The UUs Get it Right

I have spent almost a year working with UU Divest, the group originally promoting the divestment resolution, my fellow committee members, and UUA staff including the Treasurer and CFO, Tim Brennan.  What we accomplished is unique and worthy of consideration by other religious investors.

When the issue of fossil fuel divestment was promoted at last year’s General Assembly, I was largely opposed to it.  The UUA is a leader in shareholder activism to halt climate change.  I felt strongly it made no sense to simply sell our fossil fuel company to another investor that likely did not care about this critical problem.

Over the course of a year of careful negotiation with the divestment proponents, I began to change my position. Key to the success of negotiation was each side’s recognition that we were all part of the movement to halt climate change. Everyone began to realize that this was a discussion between friends and allies and the only real differences were over tactics to reach the common goal of halting climate change.

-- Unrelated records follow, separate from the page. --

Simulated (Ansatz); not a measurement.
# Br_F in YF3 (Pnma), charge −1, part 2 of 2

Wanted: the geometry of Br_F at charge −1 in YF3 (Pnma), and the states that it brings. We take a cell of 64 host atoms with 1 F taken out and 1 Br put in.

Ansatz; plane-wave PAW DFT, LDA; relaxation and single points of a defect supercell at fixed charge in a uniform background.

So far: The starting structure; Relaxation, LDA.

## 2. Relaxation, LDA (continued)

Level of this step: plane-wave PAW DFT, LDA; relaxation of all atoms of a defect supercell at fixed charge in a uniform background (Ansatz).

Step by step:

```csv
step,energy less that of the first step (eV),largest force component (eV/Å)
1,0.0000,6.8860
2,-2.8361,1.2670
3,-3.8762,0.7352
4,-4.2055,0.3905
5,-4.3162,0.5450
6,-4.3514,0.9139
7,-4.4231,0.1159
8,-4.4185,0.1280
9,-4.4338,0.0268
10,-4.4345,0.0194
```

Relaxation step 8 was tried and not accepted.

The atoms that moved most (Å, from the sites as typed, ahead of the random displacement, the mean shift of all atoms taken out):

The claim to uniqueness is no exaggeration. While other investor advocates (like Clean Yield, as I recently blogged) continue to file proposals while being of all practical purposes “out” of fossil fuel stocks, religious investors and many other asset owners continue to view the divestment debate largely as an “either-or” conundrum rather than a “both-and” opportunity, as Billenness describes it. It’s a model to emulated by asset owners who don’t want to give up their voice, but are concerned about the carbon bubble and the fact that owning fossil fuel stocks conveys a dangerous message of implicit approval of those companies’ destructive and unsustainable business models.